Fundamentals 9 min read

Unlocking Go’s sync/atomic: How Atomic Operations Achieve Lock‑Free Concurrency

This article dives deep into Go’s sync/atomic package, explaining its low‑level CPU implementation, performance advantages over mutexes, core operation families, practical examples like CAS‑based spin locks and atomic.Value hot‑reloading, and provides guidance on when to choose atomic primitives.

Code Wrench

Nov 2, 2025

Unlocking Go’s sync/atomic: How Atomic Operations Achieve Lock‑Free Concurrency

Why atomic stands out

In high‑concurrency Go programs the three main synchronization primitives are sync.Mutex, channels, and sync/atomic. sync/atomic provides lock‑free, nanosecond‑scale operations that map directly to CPU atomic instructions such as LOCK XADDQ. It is the layer closest to hardware and guarantees indivisible updates of single variables.
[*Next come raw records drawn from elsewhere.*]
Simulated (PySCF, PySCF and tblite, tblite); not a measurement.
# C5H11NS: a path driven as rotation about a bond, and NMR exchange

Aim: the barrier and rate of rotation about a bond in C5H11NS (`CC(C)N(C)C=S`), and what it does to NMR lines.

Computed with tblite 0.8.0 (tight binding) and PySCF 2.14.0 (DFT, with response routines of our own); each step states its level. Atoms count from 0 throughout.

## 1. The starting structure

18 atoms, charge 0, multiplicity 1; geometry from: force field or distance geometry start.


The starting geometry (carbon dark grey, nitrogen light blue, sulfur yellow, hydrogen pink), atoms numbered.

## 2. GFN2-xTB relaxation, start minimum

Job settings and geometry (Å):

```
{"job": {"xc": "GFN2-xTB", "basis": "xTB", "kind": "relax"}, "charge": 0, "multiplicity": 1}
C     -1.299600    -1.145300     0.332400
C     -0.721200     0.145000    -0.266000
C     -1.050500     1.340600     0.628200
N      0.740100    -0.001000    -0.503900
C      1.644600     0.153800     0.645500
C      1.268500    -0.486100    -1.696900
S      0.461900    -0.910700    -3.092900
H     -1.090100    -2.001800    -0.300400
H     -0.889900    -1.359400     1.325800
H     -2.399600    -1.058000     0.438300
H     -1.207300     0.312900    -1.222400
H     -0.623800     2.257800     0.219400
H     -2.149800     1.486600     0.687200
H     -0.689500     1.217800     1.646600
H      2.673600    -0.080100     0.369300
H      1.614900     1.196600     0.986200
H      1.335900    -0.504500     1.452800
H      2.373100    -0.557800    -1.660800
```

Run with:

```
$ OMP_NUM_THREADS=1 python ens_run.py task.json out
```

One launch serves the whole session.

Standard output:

Core atomic operation family

Add : atomic.AddInt64(&x, n) – atomic increment.

Load : atomic.LoadInt64(&x) – read with visibility guarantees.

Store : atomic.StoreInt64(&x, v) – write with ordering guarantees.

Swap : atomic.SwapInt64(&x, v) – atomic replace.

CompareAndSwap (CAS) : atomic.CompareAndSwapInt64(&x, old, new) – lock‑free conditional update.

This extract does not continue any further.